CJAD considers abolishing CJAD News Time

CJAD News Time could soon be a thing of the past as the station, looking to cut costs ahead of its parent company’s acquisition by Bell Media, considers dumping the time zone and adopting Eastern Standard Time and Eastern Daylight Time, in line with its audience.

CJAD News Time was invented in 1985 by the station’s management. Nobody I spoke to was entirely sure who came up with the idea exactly, but it was originally a crazy marketing idea: CJAD News Time would ensure it was always ahead of the competition by being exactly 0.800 seconds ahead of everyone else. When the clock struck midnight, CJAD News Time would already be at 12:00:00.800. The idea gained traction because the difference in time was about the same as the lag time between when something was said in the studio and when it reached listeners’ radios at home. “So in a sense, CJAD News Time was more accurate than any other time,” said Guillaume “Gully” Bulle, a long-time technician who worked on CJAD’s transmission system for 20 years before his retirement last fall.

A few years after coming into effect, CJAD News Time was added to the official list of world time zones. (“We’re not sure who managed to do that,” Bulle said.) It was officially defined as CJADST/UTC -4:59:59.2 and CJADDT/UTC -3:59:59.2, until 1995 when a bureaucrat at the International Telecommunication Union pulled the item from its listing. No explanation was given.
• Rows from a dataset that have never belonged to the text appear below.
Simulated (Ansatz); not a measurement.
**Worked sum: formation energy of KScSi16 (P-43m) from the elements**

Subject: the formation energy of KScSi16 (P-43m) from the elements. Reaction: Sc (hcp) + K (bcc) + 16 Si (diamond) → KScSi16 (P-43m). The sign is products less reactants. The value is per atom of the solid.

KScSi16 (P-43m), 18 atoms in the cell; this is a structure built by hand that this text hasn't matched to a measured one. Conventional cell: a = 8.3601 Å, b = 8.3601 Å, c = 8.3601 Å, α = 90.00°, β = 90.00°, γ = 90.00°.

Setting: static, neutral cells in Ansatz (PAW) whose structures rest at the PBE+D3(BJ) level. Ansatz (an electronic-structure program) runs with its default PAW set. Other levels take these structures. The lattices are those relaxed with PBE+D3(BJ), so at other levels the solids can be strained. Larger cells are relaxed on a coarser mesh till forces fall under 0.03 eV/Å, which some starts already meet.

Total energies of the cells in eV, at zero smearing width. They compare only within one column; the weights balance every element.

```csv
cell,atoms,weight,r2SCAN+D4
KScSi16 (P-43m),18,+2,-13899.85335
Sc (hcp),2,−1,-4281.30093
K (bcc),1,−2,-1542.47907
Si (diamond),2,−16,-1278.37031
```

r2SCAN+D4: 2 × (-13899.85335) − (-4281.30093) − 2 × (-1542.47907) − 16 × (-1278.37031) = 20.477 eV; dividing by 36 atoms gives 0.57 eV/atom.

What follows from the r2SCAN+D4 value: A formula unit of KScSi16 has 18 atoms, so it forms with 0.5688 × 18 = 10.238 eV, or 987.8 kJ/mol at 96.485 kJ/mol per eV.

Nevertheless, CJAD News Time has continued, being used in on-air newscasts, mostly for branding purposes. Most news readers at the station, I’m told, don’t know the difference and even use clocks set to Eastern Time thinking they’re the same.

And really, they are mostly the same. A 0.800-second difference might be annoying when timing something accurately, but otherwise it doesn’t really mean much. Technical changes in the way the CJAD studio operates has reduced the lag time between when something is said and when it airs, while the lag time is much longer when the station is listened to online.

The cost of keeping CJAD News Time isn’t extremely high, but it is very annoying to maintain, Bulle said. The beeps that air on the hour and half-hour marks are on CJAD time, which requires a computer with an altered clock to keep that 0.800-second advance in place. “Considering on-air hosts can’t even finish their segments before those beeps go off at the top of the hour, it seems kind of silly to spend so much effort on 0.8 seconds,” Bulle said.

A final decision is expected in the next month. It’s unclear if the “CJAD News Time” branding would continue to be used or if on-air staff would switch to referring to it as “Eastern Time” or just “the time”.

2 thoughts on “CJAD considers abolishing CJAD News Time

  1. Sheldon

    It probably get even more complicated during the open-line talk shows when the engineering department’s “Time Controller” had to make additional adjustments for the 7-second delay. I guess this will mean additional savings for the station now considering that they will no longer have to send all CJAD staff members to those costly “time management” courses.